From Overnight to Under an Hour: Validating NVIDIA
Isaac Lab-Arena's GPU-Accelerated Evaluation

Physical AI evaluation is no longer a downstream validation step—it is a central mechanism for guiding data collection, model design, and learning itself. Foundation models have outgrown isolated demos and narrow benchmarks. Rigorous, scalable evaluation infrastructure has become the critical bottleneck.

NVIDIA Isaac Lab - Arenais an open-source framework for large-scale policy evaluation, featuring GPU-accelerated parallel evaluation that could transform policy evaluation workflows. Today, we are sharing comprehensive benchmark results that validate those claims: Isaac Lab-Arena achieves up to 13.5× faster policy evaluation compared to sequential execution, reducing evaluation time from over 10 hours to under 1 hour for complex manipulation tasks.

This performance gain is not theoretical, and it directly powers RoboFinals, our industry-grade evaluation platform already adopted by leading foundation model teams. More broadly, it demonstrates how GPU-accelerated parallelism can unlock evaluation at the scale and speed required for modern physical AI development.

The Evaluation Challenge:
Speed Meets Scale

As generalist robot policies emerge, evaluation complexity grows rapidly. A single policy must be tested across thousands of combinations of tasks, objects, scenes, robots, and physical parameters.

Running these evaluations sequentially doesn’t scale. Waiting hours or days for results slows iteration and makes thorough testing impractical.

Isaac Lab-Arena addresses this with GPU-accelerated, parallel evaluation, enabling developers to benchmark policies at scale and iterate faster with confidence.

Benchmark Setup

We conducted comprehensive performance benchmarks comparing Lightwheel-RoboCasa-Tasks built on Isaac Lab - Arena against the widely-used RoboCasa Benchmark built on Robosuite and MuJoCo simulation stack. The test was designed to isolate performance differences primarily in parallel simulation and runtime infrastructure, not the evaluation method or policy.

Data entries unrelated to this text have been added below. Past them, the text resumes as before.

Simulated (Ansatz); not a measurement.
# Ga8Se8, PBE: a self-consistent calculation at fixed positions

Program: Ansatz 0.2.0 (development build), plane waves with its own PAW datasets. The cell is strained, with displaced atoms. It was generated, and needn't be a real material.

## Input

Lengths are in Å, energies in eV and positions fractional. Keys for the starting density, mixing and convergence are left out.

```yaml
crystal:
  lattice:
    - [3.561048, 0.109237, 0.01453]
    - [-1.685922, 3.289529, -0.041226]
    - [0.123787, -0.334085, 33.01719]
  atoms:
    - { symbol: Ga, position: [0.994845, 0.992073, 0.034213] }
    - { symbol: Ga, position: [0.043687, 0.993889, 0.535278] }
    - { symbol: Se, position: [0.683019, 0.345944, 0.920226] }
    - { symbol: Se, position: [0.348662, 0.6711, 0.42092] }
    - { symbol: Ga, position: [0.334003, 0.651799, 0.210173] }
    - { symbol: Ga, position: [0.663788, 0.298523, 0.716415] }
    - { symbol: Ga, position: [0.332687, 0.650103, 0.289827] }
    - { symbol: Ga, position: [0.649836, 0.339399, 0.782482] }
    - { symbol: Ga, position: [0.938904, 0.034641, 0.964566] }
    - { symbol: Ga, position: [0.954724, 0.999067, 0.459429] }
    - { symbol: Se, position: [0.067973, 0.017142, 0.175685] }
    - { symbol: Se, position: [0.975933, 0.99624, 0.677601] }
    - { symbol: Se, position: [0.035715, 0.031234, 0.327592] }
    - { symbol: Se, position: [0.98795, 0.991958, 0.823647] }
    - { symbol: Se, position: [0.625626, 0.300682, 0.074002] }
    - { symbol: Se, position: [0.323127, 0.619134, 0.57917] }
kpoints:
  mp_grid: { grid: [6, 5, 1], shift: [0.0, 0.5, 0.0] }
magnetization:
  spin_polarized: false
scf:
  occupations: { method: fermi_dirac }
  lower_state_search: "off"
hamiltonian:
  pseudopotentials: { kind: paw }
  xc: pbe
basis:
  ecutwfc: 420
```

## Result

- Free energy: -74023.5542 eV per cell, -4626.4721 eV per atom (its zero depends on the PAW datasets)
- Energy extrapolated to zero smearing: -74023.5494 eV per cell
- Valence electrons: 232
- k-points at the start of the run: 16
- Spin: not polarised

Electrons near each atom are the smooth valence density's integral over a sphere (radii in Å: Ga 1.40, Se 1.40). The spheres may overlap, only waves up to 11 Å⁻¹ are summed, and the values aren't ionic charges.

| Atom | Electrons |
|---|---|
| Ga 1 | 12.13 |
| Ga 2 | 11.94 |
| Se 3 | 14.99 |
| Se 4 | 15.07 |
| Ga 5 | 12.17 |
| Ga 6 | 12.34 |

*For detailed benchmark methodology and raw data, see ourtechnical documentation*.

Test Configuration

We executed 10 complex and long-horizon manipulation tasks from the RoboCasa benchmark (PrepareCoffee, QuickThaw, SteamInMicrowave, etc.) using the NVIDIA GR00T N1.5 policy on a Panda-Omron robot. Each task ran 200-step rollouts across 1,024 / 2,048 / 4,096 parallel environments on 8× NVIDIA RTX 6000D GPUs.

Controlled Comparison

We tested three configurations to cleanly isolate performance factors:

Isaac Lab-Arena Parallel

Multiple environments running
concurrently on GPUs
(the target configuration)

Isaac Lab-Arena Sequential

Single environment per GPU,
sequential execution
(to isolate parallelization benefit)

MuJoCo/RoboCasa

Original implementation,
sequential execution
(industry baseline)

All three configurations ran the same tasks, same number of episodes, same policy inference—ensuring throughput differences came purely from the simulator and runtime stack, not from task complexity or policy behavior.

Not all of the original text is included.